I am looking for irreducible polynomials to construct finite fields. In this case I need a degree $4$ irreducible polynomial over $\mathbb{Z}_3$. Is $f(x)=x^4+x+2$ irreducible over $\mathbb{Z}_3$? I don't have much practice proving the irreducibility of a polynomial. So I am not sure what I have done. It's okay?
First, I have that $f(x)$ has no roots in $\mathbb{Z}_3$. If $f(x)$ was reducible, noting that there are no $x^3$ term in $f(x)$. So the factorization could be $(x^2+2x+c)(x^2+x+d)$, where $c,d \in \mathbb{Z}_3$ ($2 \equiv -1 \pmod 3$). So, $$x^4+x+2=x^4+(c+d+2)x^2+(c+2d)x+cd$$ Then $c+d+2=0$, $c+2d=1$ and $cd=2$. But of the first two equalities I have to $d=0$, wich is impossible since $cd\neq 0$. Thus $f(x)$ is irreducible over $\mathbb{Z}_3$.
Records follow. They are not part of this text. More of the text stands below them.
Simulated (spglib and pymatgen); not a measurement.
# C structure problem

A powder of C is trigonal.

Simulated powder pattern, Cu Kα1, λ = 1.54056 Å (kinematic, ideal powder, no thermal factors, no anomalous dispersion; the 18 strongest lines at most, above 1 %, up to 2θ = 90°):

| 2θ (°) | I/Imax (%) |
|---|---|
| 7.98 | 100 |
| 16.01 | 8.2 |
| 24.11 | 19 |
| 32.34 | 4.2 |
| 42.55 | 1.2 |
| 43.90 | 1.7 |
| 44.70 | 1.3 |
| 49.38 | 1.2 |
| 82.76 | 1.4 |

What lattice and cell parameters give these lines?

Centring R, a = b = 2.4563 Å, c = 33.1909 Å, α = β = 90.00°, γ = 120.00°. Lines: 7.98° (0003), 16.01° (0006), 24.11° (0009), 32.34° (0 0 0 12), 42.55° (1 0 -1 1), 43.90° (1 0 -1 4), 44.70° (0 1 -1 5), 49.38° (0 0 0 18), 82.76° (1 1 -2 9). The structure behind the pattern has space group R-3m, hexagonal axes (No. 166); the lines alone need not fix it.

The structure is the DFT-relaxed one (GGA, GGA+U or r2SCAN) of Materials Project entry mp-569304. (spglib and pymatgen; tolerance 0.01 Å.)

What you did is fine. Here is a conceptual overkill. First as $f(x)$ has no root in $\mathbb F_3$, if it's reducible, all its roots must be in $\mathbb F_9$, and the Galois group $G(\mathbb F_9/\mathbb F_3) = \{1, \rho\}$ where $\rho(x) = x^3$ is the Frobenius element. In particular, if $x\in \mathbb F_9\setminus \mathbb F_3$, its unique Galois conjugate is given by $\rho(x)=x^3$, therefore $x^4=x\cdot\rho(x)\in\mathbb F_3$. From the equation $x^4+x+2=0$, we get $x = -2 - x^4\in\mathbb F_3$, but we have already said $x\not\in\mathbb F_3$.
If you don't know Galois theory yet, note that $\mathbb F_9^{\times}$ is a (cyclic) group of order $8$, hence $x^8=1$ and $x^4=\pm 1\in\mathbb F_3$.